WHEN United States President Donald Trump came to deliver his State of the Union message before a joint session of the US Congress last Wednesday, Speaker Nancy Pelosi extended her hand in welcome, but the President ignored it, refusing to shake hands with her. That marked the start of the annual presidential address that turned out to be most divisive.
Over an hour later, as Trump ended his speech, and Senate President Mike Pence stood up to join the applause, Speaker Pelosi tore up her copy of the president’s speech and tossed it aside.
It was a show of open enmity between the two leaders of America’s two major political parties – the Republicans and the Democrats – and it looks like that same enmity will govern the coming election campaign leading to the presidential election in November.
The President used the speech to claim notable achievements in increased American manufacturing, new lows in unemployment, and the benefits gained in the trade war with China. The Republican legislators repeatedly stood up to applaud their president, while the Democrats mostly sat quietly on their side of the hall.
Some of the lawmakers put on a show of bipartisanship. And about two dozen of them wore purple coats – purple being the mixture of red, the Republican color, and blue, the Democratic color. But the dominating images of this year’s State of the Union affair were President Trump ignoring Speaker Pelosi’s extended hand of welcome, followed over an hour later by the speaker tearing up her copy of the speech. “It was the courteous thing to do, considering the alternatives,” she explained later.

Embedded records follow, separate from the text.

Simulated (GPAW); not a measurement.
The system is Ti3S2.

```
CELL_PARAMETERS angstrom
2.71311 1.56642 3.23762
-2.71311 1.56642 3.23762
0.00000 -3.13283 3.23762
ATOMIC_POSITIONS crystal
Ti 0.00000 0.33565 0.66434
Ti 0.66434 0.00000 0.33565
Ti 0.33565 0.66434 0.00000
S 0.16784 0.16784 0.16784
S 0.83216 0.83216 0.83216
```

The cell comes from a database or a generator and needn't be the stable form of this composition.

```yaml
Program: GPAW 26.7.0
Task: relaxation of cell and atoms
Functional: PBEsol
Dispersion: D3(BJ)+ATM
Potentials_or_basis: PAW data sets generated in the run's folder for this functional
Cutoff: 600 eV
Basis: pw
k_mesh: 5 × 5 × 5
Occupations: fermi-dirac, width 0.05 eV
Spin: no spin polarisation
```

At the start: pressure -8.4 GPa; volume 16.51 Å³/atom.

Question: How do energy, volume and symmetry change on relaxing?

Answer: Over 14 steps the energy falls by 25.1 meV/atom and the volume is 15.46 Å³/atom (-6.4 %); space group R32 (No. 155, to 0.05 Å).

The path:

There will be little courtesy in the coming presidential election campaign, whoever the Democrats finally chose to be their presidential candidate. They will be choosing from among several aspirants in a series of state conventions and caucuses.
So many have come out to seek the nomination, an indication of the intensity of their desire to fight Trump, with former Vice President Joe Biden, Bernie Sanders, Elizabeth Warren, Pete Buttigigue, and Michael Bloomberg among the more prominent ones.
There has been much hostility in the Democratic intramurals at times, but they should all be together when the final one is chosen to face the Republicans’ Trump in an election campaign that could be bitter and divisive for the nation.